WarrantThe Fourth Amendment protects citizens from unlawful and unreasonable search and seizure. Yet that protection is being slowly eroded away. Thanks to the “War of Drugs” and the “War on Terror” government, at the state and federal level, has worked alongside the courts to gradually diminish the range and force of the protections that were meant to be inviolable rights of all citizens.

This year has seen two serious blows to the constitutionally-protected freedoms of the Fourth Amendment. The first was a ruling by the US Supreme Court in February that makes it easier for police to enter and search private homes without warrants. Previous interpretations by the court had held that in cases of disagreement between residents on whether to admit police to search a residence without a warrant, one resident’s permission was sufficient to prevent the search. Under the new ruling, one resident is sufficient to admit police, even over the protest of another resident.
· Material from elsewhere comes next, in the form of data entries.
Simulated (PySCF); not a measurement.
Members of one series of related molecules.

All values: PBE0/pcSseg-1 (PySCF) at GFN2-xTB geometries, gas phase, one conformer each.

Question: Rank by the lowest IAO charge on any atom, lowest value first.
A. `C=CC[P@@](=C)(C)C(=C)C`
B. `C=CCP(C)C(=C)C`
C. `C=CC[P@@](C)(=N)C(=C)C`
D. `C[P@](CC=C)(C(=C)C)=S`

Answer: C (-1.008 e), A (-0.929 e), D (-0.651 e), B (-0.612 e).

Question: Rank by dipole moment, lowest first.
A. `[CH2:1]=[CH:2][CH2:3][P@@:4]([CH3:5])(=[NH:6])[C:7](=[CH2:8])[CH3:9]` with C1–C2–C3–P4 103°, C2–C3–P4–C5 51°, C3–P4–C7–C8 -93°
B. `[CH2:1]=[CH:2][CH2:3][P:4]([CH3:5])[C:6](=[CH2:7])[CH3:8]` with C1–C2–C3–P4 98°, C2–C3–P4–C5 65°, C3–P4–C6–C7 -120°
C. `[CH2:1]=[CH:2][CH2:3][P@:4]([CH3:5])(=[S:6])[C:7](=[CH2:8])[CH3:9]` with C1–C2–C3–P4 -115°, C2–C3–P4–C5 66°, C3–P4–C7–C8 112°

This ruling inherently dilutes the right of individuals to their own private domicile and to be protected from police searching their property without their permission. This outrageous decision will no doubt further damage the guarantees and protections promised by the Constitution.

The second assault on protections against search and seizure happened in Pennsylvania this month. Pennsylvania has for many years been more resistant than other states to the destruction of Fourth Amendment rights. The constitution of the commonwealth has traditionally been interpreted as going even further than the Fourth Amendment, extending protections to property such as motor vehicles. In fact, police officers had to call a judge in order to obtain permission to search a car.

That protection has now been overturned by the Supreme Court of Pennsylvania. Now police can search cars on their own initiative, as they can in most states. The commonwealth was one of the last hold-outs on this issue. Without it, the norm of searching citizens’ vehicles at police discretion is unchallenged in statutes of the state and federal governments.

These attacks at the federal and state levels on a core constitutional right have angered people across the political spectrum. Even the usually left-leaning Huffington Post has reported angrily on the rulings.

The US Supreme Court ruling in particular is demonstrative of the problems that can arise when the political leadership of both parties holds a convergent view of policy that does not align with the desires of the broader polity. In a duopolistic political system, the political agenda can be almost impossible to challenge when such convergences occur. If the major political agents agree to act in a way that is contrary to that of the people, the system often denies any redress.

The only way to challenge the system, as it stands now, would be to mount primary challenges. The Republican Party is being convulsed by such a process now, but the Democrats remain largely unperturbed. Citizens who value their rights cannot permit the political actors who represent them to ossify policies directly antithetical to their express will. It remains to be seen whether Americans can successfully band together to protect their rights from government encroachment. On this issue, with sufficient anger from both left and right, there is reason to hope.